Mystic — Education reform is touching every grade level in the state — from preschool through high school — because, increasingly, getting a job means going to college first.

"It is estimated in Connecticut that by 2018, 67 percent of jobs will require college or some other form of post-secondary higher education," state Education Commissioner Stefan Pryor said. "It is not a severe exaggeration to say that college is the new high school."

Pryor, along with Dianna Roberge-Wentzell, chief academic officer for the state Department of Education, participated Friday in a panel discussion on education reform at the Quality Inn sponsored by the Chamber of Commerce of Eastern Connecticut.

Pryor and Roberge-Wentzell gave a brief presentation on the new Common Core State Standards and how they are changing curriculum for students in kindergarten through 12th grade.

Pryor said the goal of Common Core, which is being introduced in 45 states, including Connecticut, is to raise academic achievement and to make sure that students are ready for college and a career. But he also said that education reform is starting even earlier, with toddlers. A recent law put all early childhood education under a unified Office of Early Childhood.

The commissioner said preschool centers and other institutions that claim to teach preschool-aged children will be evaluated and rated, ensuring that children receive the best preparation prior to starting school.

"After all, early childhood education is education reform," Pryor said.

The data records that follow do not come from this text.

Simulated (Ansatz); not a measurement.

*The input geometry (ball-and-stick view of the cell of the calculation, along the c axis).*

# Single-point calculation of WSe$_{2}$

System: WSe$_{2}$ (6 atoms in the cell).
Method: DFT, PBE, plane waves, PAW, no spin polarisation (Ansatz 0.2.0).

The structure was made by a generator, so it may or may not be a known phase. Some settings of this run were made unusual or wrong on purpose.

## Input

Under Common Core standards, teachers will be evaluated and given "meaningful feedback" aimed at helping performance for both educators and students, he said.

Pryor told the audience of chamber members that a new governance board for the technical schools has an emphasis on inviting the private sector to help improve relationships with business and industry.

Pryor said he is acutely aware that to make the new standards work will require time and support. This may mean extending the school day or year and creating Saturday academies, he added.

"We've got to do better by our young people by preparing them for college," he said. "Not just by entering college but by succeeding in college and completing it."

Pryor said a staggering 70 percent of students in community colleges require some remediation by the time they enroll because they hadn't acquired the skills needed to be successful.

Roberge-Wentzell said the new standards are intended to help connect classroom learning with real-world experiences and help prepare students for the global economy. She said the new education standards are based on proven techniques used in other countries, including Germany and Singapore, where children excel in subjects such as math.

The new math curriculum shifts from a broad array of topics to a more concentrated and in-depth approach that focuses on three or four key topics that are studied throughout the school year before students move on.

"This creates students who have a deep number sense and helps them understand how they arrive at answers," said Roberge-Wentzell. "We like to see more discussion than individual work."

In English Language Arts, the biggest change is the infusion of nonfiction into the curriculum. At the elementary level, where students read almost all fiction, the goal is to read 50 percent nonfiction. At the high school level, the nonfiction percentage is expected to be 70 percent.

Pryor said some school districts are voluntarily giving students a new computerized test developed by the Smarter Balanced Assessment Consortium that will assess how students are doing under the new Common Core standards.

The new test will replace the longstanding Connecticut Mastery and Connecticut Academic Performance tests. By next year, every district will have to use the Smarter Balanced assessment.